[pgpool-general: 1253] Strange issue with ports remaining open after switchover

Wed Dec 12 17:58:41 JST 2012

Hi,

I'm having a really strange issue with pgpool. Let me first explain the setup.

We have 2 physical servers that both run Postgres in master/slave
setup using streaming replication and this is controlled by pgpool.
Pgpool itself is also running on both the machines using the watchdog
functionality.

The servers have a dedicated interconnect used for the replication
between Postgres and by pgpool to connect to the Postgres backends.
The servers also have a frontend connection used by the clients to
connect to pgpool.

At a steady state one server is the postgres master, the other the
pgpool master.

Now the issue, we have been testing the redundancy of this setup and
in one scenario we see this strange issue.

The scenario is this. We kill the master postgres server, the master
pgpool server which is up to that moment a postgres slave then becomes
the postgres master. This all works fine. The problem appears when we
want to do the failback.

So we restore the server and then let pgpool do a node recovery so
that the failed server becomes a postgres slave. Then we also start
pgpool on the recoverd server which becomes a pgpool standby. Then
finaly to return to our steady state we want to failover the pgpool
master to the recovered node.

We do this by simple stopping the current pgpool master so that the
standby takes over. Up to here everything works fine.

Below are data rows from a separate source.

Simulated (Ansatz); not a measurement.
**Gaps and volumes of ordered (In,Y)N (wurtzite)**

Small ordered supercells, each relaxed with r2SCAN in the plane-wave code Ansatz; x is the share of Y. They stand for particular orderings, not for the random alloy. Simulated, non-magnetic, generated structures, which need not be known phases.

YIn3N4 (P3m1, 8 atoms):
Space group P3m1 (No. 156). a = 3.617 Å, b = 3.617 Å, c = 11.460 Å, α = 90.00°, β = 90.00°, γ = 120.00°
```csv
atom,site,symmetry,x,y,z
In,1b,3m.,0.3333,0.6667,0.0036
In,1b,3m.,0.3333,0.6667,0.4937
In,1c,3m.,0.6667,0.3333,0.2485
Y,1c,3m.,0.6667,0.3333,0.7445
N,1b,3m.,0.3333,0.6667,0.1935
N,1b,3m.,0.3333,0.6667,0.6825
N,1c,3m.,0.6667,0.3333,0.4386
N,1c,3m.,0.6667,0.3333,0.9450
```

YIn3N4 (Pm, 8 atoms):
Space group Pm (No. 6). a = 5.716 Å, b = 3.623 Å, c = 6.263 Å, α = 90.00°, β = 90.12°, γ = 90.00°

It is only when we want to start pgpool again so it can become a
standby that we see the issue.

Pgpool does not want to startup again because its ports are in use
(9898 and 9999). We double check to see that there are no pgpool
processes left and that is the case. Using netstat we can see that the
ports are now in use by a SSH process that parts of the recovery
scripts that will start Postgres on the other node.
Postgres is running fine on the other node so I kill that ssh process.
But then the pgpool still fails, now netstat shows that the ports are
used by the local postgres process.

And that is the behavior that I don't understand.

The only way to recover from this is to stop and restart the whole
stack (both postgres & pgpool on both nodes). And this is of course
not what you want in a redundant clustered setup.

Does anyone has any idea what exactly is going on here?

Thank you,
Tim

--
Tim Verhoeven - tim.verhoeven.be at gmail.com - 0479 / 88 11 83

Hoping the problem  magically goes away  by ignoring it is the
"microsoft approach to programming" and should never be allowed.
(Linus Torvalds)